On Sunday, July 21, 2019, Pastor Jennifer Smith-Walz preached on the topic “Growing Up in Faith” from the sermon series “Ages and Stages.” Her sermon is based on the scripture reading from 1 Corinthians 13: 8-12.
When has your life been disrupted or thrown off course? When have you fallen or failed, or hit a wall, in a way that you couldn’t keep on living your life the same way that you had been doing before? Maybe it was a time when you knew that you needed to run away quickly from the trouble in which you found yourself. When have you hit rock bottom? Maybe it was a time like Moses, when you were in fear and rage came welling up. Maybe your experience was something like David’s when your whole world came crashing down around you when you felt you had overstepped the bounds. Maybe there was even adultery and getting people in your way out of the way.
Maybe it was more like Job when you suffered a severe loss of everything you held dear. Perhaps it was like that of Peter. Walking on water with Jesus, only to find yourself plunging into the bottom of the sea. Maybe you were thrown to the ground like Paul, who was on a crusade to make the world a better place. Or was it like that of the prodigal son who found himself in a pigpen? Or the older brother doing it right all along yet finding himself staying outside the party? Some have even suffered divorce, bankruptcy, and addiction.

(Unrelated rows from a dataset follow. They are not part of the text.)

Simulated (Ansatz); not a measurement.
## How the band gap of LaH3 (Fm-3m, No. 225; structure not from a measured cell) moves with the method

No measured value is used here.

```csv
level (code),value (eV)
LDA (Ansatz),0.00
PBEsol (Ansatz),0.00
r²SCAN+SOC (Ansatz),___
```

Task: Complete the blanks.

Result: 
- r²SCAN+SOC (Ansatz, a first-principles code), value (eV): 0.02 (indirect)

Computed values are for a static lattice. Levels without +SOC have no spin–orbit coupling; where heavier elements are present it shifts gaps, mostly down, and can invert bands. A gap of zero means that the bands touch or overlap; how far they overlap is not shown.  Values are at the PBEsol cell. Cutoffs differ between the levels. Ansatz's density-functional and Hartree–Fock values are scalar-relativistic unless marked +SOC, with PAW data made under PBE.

This idea came from a survey I sent out in May asking for your response. Over half of the respondents expressed concerns for children and grandchildren and longing for intergenerational connection, not just within one age group or another. However, failure is crucial in our life of faith and being a mature Christian. Just like child growth and development, our faith has direction and movement – a trajectory. Life is going to present us with failures all around, no matter how hard we try. I grew up thinking that we were supposed to be perfect, and we could avoid failure and squash imperfections. It turns out we are likely to stay on the path we are already on, even if we are going nowhere. Unless, of course, we have help and encouragement.
Many philosophers from Carl Jung, to Erik Erickson, to James Fowler, to John Wesley have written about the stages that we go through as human beings seeking a more mature life. But the person I’m going to be most indebted to today is Richard Rohr who stated that the spiritual life explains how we can very quickly get lazy and stuck in our path if we don’t have other people or other experiences that are helping us to move along this path. And Rohr uses an image that is called the ‘Two Halves of Life.’ Both ‘Halves’ are essential, and we cannot skip over the second ‘Half.’ Wherever you are in your faith journey or maturity is excellent. You should celebrate and allow room for growth.
But what happens is that immature leaders rise and immature groups keep our systems moving in these ways. What we need is a group of people, family, church communities, other communities that help us to see ourselves for who we are and help us to see something of who we can become and for this we need people who are further along on their journey than we are. Still, we require experiences of falling and failing as well as that community of people that can help us, when that happens, to see that there is something beyond that. Someone especially who can help us move from that deep dark place?
Paul presents this picture of love that is extraordinary and way beyond any one’s grasp, the kind of love that only God embodies. He is holding up a mirror to us showing us what we look like and opening a window into what God is doing in us and for us, saying “You are a beloved child of God and more.” Can you draw an image of what is your trajectory of faith and life and love? Can you feel God’s love interwoven into all of it even at the very worst time of your life? Then I invite you to name wise men around you, the elders in your life who have to help you see where your life is going to go – where you are being invited by God to go.